[<prev] [next>] [<thread-prev] [thread-next>] [day] [month] [year] [list]
Message-ID: <f1137fcf-1778-4811-9211-4beb95db3a32@uni-osnabrueck.de>
Date: Tue, 3 Feb 2026 09:36:24 +0100
From: Kathrin Elmenhorst <kelmenhorst@...-osnabrueck.de>
To: Neal Cardwell <ncardwell@...gle.com>
Cc: Eric Dumazet <edumazet@...gle.com>, Kuniyuki Iwashima
<kuniyu@...gle.com>, netdev@...r.kernel.org
Subject: Re: [PATCH net-next] net: tcp_bbr: use high pacing gain when the
sender fails to put enough data inflight
> AFAICT this patch does not look like a safe solution, because there
> are many reasons that the actual number of bytes in flight can be less
> than the target inflight. Notably, it is very common for applications
> to be application-limited, i.e., they don't have enough data to send
> to fully utilize the BDP of the network path. This is very common for
> the most common kinds of TCP workloads: web, streaming video, RPC,
> SSH, etc. It does not seem safe to increase the pacing gain to
> bbr_high_gain in these common application-limited scenarios, because
> this can cause bursts of data to arrive at the bottleneck link at more
> than twice the available bandwidth, which can cause very high queuing
> and packet loss.
Absolutely, app-limited and contention-limited sockets exhibit similar
characteristics in terms of inflight bytes. My understanding was that
BBR uses high pacing gain when the socket is app-limited anyways, is
that not correct?
For example, bbr_check_full_bw_reached returns early if the socket is
app-limited, so that BBR stays in (or is reset to) STARTUP mode with
high pacing gain. This behavior actually gave me the idea to fix the
contention-limited socket in a similar way. But maybe I am missing
other cases where BBR reacts differently to app-limitation.
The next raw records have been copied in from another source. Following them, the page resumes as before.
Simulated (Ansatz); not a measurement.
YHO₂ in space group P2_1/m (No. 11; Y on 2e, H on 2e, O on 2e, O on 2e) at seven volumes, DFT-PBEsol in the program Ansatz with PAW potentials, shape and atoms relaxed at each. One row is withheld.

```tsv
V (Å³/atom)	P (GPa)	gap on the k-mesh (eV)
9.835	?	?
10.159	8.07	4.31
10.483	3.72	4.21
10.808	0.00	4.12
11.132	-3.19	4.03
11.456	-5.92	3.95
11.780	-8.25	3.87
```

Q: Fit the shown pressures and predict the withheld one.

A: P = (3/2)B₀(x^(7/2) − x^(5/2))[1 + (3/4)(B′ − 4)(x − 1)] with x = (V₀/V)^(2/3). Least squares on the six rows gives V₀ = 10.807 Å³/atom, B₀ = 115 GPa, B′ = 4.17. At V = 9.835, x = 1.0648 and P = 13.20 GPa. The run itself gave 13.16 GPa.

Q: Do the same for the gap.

> But if you have further results that you can share, I'd appreciate it.
I separately sent you the arXiv link to our paper. Due to a conference
submission policy, we are not allowed to advertise it on a public
mailing list yet.
Thanks,
Kathrin
On 2/2/26 17:22, Neal Cardwell wrote:
> On Mon, Feb 2, 2026 at 5:15 AM kelmenhorst
> <kelmenhorst@...-osnabrueck.de> wrote:
>> This patch addresses a robustness issue of TCP BBR when run in Virtual Machines
>> - a common use case considering modern web hosting.
>> Prior experiments in AWS VMs (https://ieeexplore.ieee.org/abstract/document/9546441),
>> and our recent measurements in a controlled setup show that VM-based BBR senders
>> heavily underestimate the available bandwidth during periods of CPU contention.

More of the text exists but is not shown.